Dear critics of Google’s choice for their Google Doodle of the Day:

What part of “serving the poor” is not aligned with today, a celebration of Jesus’ renewal and purpose in life?

In no way am I saying Cesar Chavez is Jesus, but are Chavez’s (and Dolores Huerta, by the way) works not aligned with the auspices of serving the poor and helping the needy? While Jesus worked with the Peters and Josephs in his congregation, Cesar worked with the Jesuses, Joses, and Pedros in the fields of California’s wine gardens in his day, but that’s besides the point.

Because I’m a Catholic of Jesuit upbringing, let me pull out my handy-dandy Bible and give you a few quotes from the New Testament to jog your memory:

Luke 4:16-21. And He came to Nazareth, where He had been brought up; and as was His custom, He entered the synagogue on the Sabbath, and stood up to read… “The Spirit of the LORD is upon Me, because He appointed Me to preach the gospel to the poor. He has sent Me to proclaim release to the captives, and recovery of sight to the blind, to set free those who are downtrodden, to proclaim the favorable year of the LORD… Today this Scripture has been fulfilled in your hearing.”

Luke 6:20-21. Blessed are you who are poor, for yours in the kingdom of God. Blessed are you who hunger now, for you shall be satisfied. Blessed are you who weep now, for you shall laugh.

James 2:5. Did not God choose the poor of this world to be rich in faith and heirs of the kingdom which He promised to those who love Him?

Shall I continue?

Luke 14:12-14. “When you give a luncheon or a dinner, do not invite your friends or your brothers or your relatives or rich neighbors, lest they also invite you in return, and repayment come to you. But when you give a reception, invite the poor, the crippled, the lame, the blind, and you will be blessed, since they do not have the means to repay you; for you will be repaid at the resurrection of the righteous.”

Luke 12:44. “Sell your possessions and give alms; make yourselves purses which do not wear out, an unfailing treasure in heaven, where no thief comes near, nor moth destroys. For where your treasure is, there will your heart be also.”

I love Luke. Not the rapper, but the writer of the Gospel. OK, OK, one more.
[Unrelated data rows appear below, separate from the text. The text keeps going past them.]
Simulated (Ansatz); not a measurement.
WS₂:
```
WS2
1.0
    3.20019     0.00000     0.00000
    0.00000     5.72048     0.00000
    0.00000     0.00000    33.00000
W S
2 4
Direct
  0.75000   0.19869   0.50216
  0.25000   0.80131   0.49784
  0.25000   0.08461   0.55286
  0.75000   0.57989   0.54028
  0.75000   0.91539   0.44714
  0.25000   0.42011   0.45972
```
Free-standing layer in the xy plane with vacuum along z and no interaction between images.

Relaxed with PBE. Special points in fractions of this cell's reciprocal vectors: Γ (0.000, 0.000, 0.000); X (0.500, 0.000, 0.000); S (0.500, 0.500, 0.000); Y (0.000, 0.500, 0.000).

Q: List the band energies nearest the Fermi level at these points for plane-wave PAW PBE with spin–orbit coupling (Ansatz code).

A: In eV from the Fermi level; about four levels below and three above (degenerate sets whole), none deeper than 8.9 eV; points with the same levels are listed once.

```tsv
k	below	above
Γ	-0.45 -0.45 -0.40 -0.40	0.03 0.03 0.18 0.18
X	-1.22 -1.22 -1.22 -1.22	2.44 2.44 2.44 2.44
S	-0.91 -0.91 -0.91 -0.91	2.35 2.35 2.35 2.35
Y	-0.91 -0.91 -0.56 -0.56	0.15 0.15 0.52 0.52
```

In those days, when there was a very great multitude, and they had nothing to eat, Jesus called his disciples to himself, and said to them, “I have compassion on the multitude, because they have stayed with me now three days, and have nothing to eat. If I send them away fasting to their home, they will faint on the way, for some of them have come a long way.”

His disciples answered him, “From where could one satisfy these people with bread here in a deserted place?” He asked them, “How many loaves do you have?” They said, “Seven.”

He commanded the multitude to sit down on the ground, and he took the seven loaves. Having given thanks, he broke them, and gave them to his disciples to serve, and they served the multitude. They had a few small fish. Having blessed them, he said to serve these also. They ate, and were filled. They took up seven baskets of broken pieces that were left over. Those who had eaten were about four thousand. Then he sent them away.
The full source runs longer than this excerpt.